AWS Micro Gateway consistently dropping WiFi connection

Hi,

I have noticed that my AWS gateway consistently disconnects from its WiFi connection.

I will see the LED turn green for a while, then start blinking red. Sometimes, it will transition through some other colors, as well, before blinking red. But the last few times has been a direct transition.

It’s very repeatable.

I have tried three different WiFi networks including my mobile hotspot which I put right next to the gateway. I was wondering if it’s possibly a signal strength issue.

Is there anything else I could try? Has this behavior been observed with this device before?

Thanks!
Jason

Will the micro go into an error condition is there is no XBee in the socket?

I had removed it, and then when I put it back in, the disconnection/errors seemed to go away. I’m not claiming cause and effect, yet, but I thought I’d ask.

Thanks!
J

Hi Jason,

Yes, the gateway will flash errors if it’s not able to communicate with the XBee module. If you want to spoof the XBee module I guess you would also need to respond to requests being sent to the XBee module. I hadn’t thought of that before when you brought this up but this will definitely be required.

The Gateway is going to send some AT commands to the XBee to get some information so your serial device will need to handle them.
The first thing it will request is the Serial Low(SL), then it will request the network ID(ID), then it will request the Preamble ID(HP), then it will request the Tx Power(PL). After this the the Gateway needs to verify that the XBee module is still there and functional at all times so every 30 seconds it will send the Serial Low(SL) command to make sure the XBee module is still functional. You need to respond to these requests with an AT response frame packet, documented here:
https://www.digi.com/resources/documentation/Digidocs/90002173/#reference/r_frame_0x88.htm%3FTocPath%3DFrame%20descriptions|_____8

The commands the Gateway will send your serial device are AT Command Frames documented here:
https://www.digi.com/resources/documentation/Digidocs/90002173/#reference/r_frame_0x08.htm%3FTocPath%3DFrame%20descriptions|_____2

When you receive data from the Gateway Module just check the Frame Type and if it is 0x08 then check the AT command bytes to see what the command is and respond appropriately.

1 Like

Got it. Thanks!

That will make the driver code a bit more complex, but not impossible. Thanks for the quick reply!

Jason

No problem Jason. At this point it probably would have been cheaper to buy a sensor :joy:

If you put together a driver for this and felt so inclined I’m sure future users would greatly appreciate if you could share what you put together. I definitely see the benefit of being able to “spoof” sensors in this way. Would give users a way to test it out without buying several pieces of expensive hardware.

Thanks Jason,
Travis Elliott

At this point it probably would have been cheaper to buy a sensor

Ha! I agree! I haven’t ruled that out, yet.

The long game here is to prep this gateway for use with an XBee form factor compression/analytics module that we have prototyped. I have done some write-ups and videos of using it with an XBee cellular module for inline data compression.
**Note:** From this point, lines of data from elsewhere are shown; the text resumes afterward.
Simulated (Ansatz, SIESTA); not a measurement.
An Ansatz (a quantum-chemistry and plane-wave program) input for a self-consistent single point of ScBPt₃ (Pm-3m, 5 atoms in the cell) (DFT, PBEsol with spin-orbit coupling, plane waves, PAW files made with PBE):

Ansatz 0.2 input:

Our board fits right in between the modem and the XBee socket:


(XGZ - Near-Sensor IoT Compression Module | Alorium Technology)

The idea with your gateway would likely focus more on analytics. I’d like to drop our module into the XBee socket and be able to send data up to AWS/Google/Azure through the ESP32 board.

The first demo would focus on simple unsupervised clustering and outlier detection on our board and only send info to the cloud when specific triggers happen.

If you have any recommendations for a path that could get me to something like that faster than what I’m doing, I’m all ears. :smiley::ear:

Thanks!
Jason

You’ve got your work cut out there. I wrote our gateway code that receives data from the sensors over XBee and then parses it, converts it to JSON, and then uploads it to those cloud platforms over MQTT. I couldn’t see a reasonable way to support all those cloud platforms on one device just due to memory storage and RAM availability. AWS requires x509 certificates for The MQTT connection which was really fun(:stuck_out_tongue_closed_eyes:). Google and Azure both use rotating keys so you have to send requests to update basic auth credentials so that’s also a pain in the butt.

I wish I could share the source code for the gateways, would certainly be a big benefit I’d think to a user such as yourself, but management close sourced the source code for all the gateways so my hands are tied. Not to say I can’t provide you a little support here and there though.

A word to the wise, don’t try to use off the shelf libraries for any of the cloud platforms(AWS, Azure, Google IoT, etc). They all work over MQTT. Just use the PubSubClient. It’ll do everything you need to do over The MQTT connection, although you will most certainly need to increase the transmit packet buffer size as it’s only 128 bytes by default. From there the main difference between the different platforms is authentication and topic/packet structure. I attempted to simplify user setup as much as possible so the gateways do most of the heavy lifting of obtaining credentials while the user just has to enter the Connection String for Azure, IAM credentials for AWS, or Region, Location, and OAuth Token for Google IoT.

Best of luck and let me know if I can help.

Thanks for the guidance.

I would not try to replicate all the work that is being done in the ESP32 firmware. The only component I am hoping to swap out is the XBee radio. Our board would still talk to the ESP32 though UART just like the current setup.

And, in fact, there’s probably room for a version that includes the XBee wireless module still. The XGZ board can function as a passthrough module providing some processing on the data before it hits the WiFi connection.

BTW - great work on this device. Very clean hardware and a pleasure to use. The quality is outstanding!

I appreciate your support!

Jason

Thanks Jason, we take pride in our products. Let us know if you need anything.